|is it possible to streach road shoes||ishmael|
Apr 2, 2002 4:50 PM
|my left foot is half a cm shorter and it goes numb sometimes from pushing against the tip of my shoe...ideally id have two different sized shoes but thats not going to happend...my shoes are synthetic leather northwave shoes|
|Had the same problem-||rideslikeagirl|
Apr 2, 2002 4:57 PM
|LBS had a suggestion if they didn't stretch after a few long rides.
Rubbing alcohol on a cotton swab, inside the shoe, on the offending spot. Then push, push, push.
They actually had a solution (other than alcohol) that's specifically for stretching shoes. Check with you lbs or maybe a regular shoe store.

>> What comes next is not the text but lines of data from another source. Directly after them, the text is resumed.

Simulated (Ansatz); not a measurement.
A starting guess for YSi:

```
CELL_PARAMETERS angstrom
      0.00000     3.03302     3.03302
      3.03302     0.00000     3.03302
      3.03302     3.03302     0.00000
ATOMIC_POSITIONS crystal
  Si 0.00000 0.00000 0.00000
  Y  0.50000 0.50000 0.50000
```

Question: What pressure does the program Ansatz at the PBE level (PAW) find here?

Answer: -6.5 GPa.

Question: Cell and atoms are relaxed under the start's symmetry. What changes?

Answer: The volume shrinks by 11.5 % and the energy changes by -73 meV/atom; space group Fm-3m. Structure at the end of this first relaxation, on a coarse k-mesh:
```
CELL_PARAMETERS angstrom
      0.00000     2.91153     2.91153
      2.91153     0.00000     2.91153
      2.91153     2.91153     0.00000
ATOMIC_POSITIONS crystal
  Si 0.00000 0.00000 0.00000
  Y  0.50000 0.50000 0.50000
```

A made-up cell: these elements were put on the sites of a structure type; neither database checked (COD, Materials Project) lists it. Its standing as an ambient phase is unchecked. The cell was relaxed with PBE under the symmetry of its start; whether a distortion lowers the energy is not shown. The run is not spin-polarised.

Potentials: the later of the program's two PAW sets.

|re: is it possible to streach road shoes||MikeC|
Apr 2, 2002 5:24 PM
|I tried stretching Lorica (synthetic leather) road shoes with no luck. I sprayed them with the "shoe stretch" stuff they sell in shoe repair stores, then put shoe trees in them. No luck. I stuffed them with plastic bags full of water and put them in the freezer. No luck. Then I took them to an old Italian shoemaker who used his magic on them. They stretched about a quarter size after he worked them over for about a week, then they shrank back to their previous size in another week.
Finally, I turned a heat gun on them while they had shoe trees in them. The mesh panels melted, and they became completely useless.
Apr 2, 2002 6:15 PM
|Order next size down so that your smaller foot fits and then file your larger foot down so that it fits the smaller shoe! Problem solved. =)|
Apr 2, 2002 7:08 PM
|yes ..i think that is the cheapest solution...but it might grow back....ill bind it..|
|Leather will stretch; most synthetics won't||cory|
Apr 3, 2002 8:57 AM
|The trick is to buy to fit the big foot, naturally. Shoes come boxed with the right ready to try on, the left stuffed with paper underneath it. My left foot is a little bigger than the right, so I have to dig all that junk out and try the left shoe. Shoe clerks (in the few places that still have clerks) hate it.
As for the stretch, though--none of the usual methods will work with most synthetic shoes. They aren't going to break in, either--what you feel is what you get.